MONTH-IN-BRIEF (Feb 2024)
Bespeaks-Caution Doctrine Applied in Dismissed SPAC Lawsuit
By Yelena Dunaevsky, Esq., SVP & Partner, Transactional Insurance
On February 6, 2024, the US District Court for the Southern District of New York dismissed a putative class action asserting claims under Sections 10(b) and 14(a) of the Securities Exchange Act against Trident Acquisitions Corp., a SPAC, and certain of its directors and officers. The SPAC’s merger with Lottery.com, Inc. (the Target) closed in October 2021. Plaintiffs alleged that the defendants misrepresented financial information and regulatory compliance and controls information of the Target before and after the merger. Some of the statements at issue involved financial projections and forward-looking statements, a notoriously controversial topic in the world of SPACs.
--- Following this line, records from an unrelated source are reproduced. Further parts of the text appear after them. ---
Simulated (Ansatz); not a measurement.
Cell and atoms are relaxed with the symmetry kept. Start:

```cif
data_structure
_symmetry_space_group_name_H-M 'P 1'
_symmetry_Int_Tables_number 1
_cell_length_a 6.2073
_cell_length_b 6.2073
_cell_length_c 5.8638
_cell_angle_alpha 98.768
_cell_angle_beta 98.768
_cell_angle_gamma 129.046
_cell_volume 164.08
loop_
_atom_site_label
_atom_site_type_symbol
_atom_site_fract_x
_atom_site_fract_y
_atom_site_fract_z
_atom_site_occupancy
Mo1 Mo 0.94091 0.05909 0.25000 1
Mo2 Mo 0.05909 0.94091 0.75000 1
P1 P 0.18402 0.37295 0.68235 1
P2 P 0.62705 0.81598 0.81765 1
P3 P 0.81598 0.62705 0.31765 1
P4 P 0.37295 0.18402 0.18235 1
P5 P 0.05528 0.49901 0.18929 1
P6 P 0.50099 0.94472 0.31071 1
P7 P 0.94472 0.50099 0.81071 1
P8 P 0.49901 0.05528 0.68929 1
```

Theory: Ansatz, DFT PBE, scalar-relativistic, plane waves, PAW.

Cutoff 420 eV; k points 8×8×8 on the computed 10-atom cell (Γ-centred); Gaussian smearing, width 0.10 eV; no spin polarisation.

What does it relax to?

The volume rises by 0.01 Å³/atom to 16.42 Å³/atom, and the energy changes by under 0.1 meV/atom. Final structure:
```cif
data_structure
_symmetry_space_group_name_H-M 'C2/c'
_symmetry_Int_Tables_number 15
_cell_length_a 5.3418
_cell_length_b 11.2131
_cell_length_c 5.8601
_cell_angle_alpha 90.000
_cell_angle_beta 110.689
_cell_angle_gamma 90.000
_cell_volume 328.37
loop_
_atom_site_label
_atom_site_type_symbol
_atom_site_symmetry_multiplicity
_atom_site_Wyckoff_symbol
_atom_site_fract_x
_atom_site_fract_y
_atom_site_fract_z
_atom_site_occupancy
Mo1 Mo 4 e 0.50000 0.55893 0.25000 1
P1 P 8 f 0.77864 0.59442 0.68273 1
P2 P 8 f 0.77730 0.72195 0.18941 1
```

The court stated that “[t]wo doctrines – one statutory, the other judge-made – protect certain forward-looking statements from serving as the basis for claims of securities fraud.” The first doctrine derives from the Private Securities Litigation Reform Act of 1995 (the PSLRA), which has been subject of many heated SPAC-related discussions and was featured in the recently finalized SEC SPAC rules. The PSLRA creates a statutory “safe harbor” for certain forward-looking statements.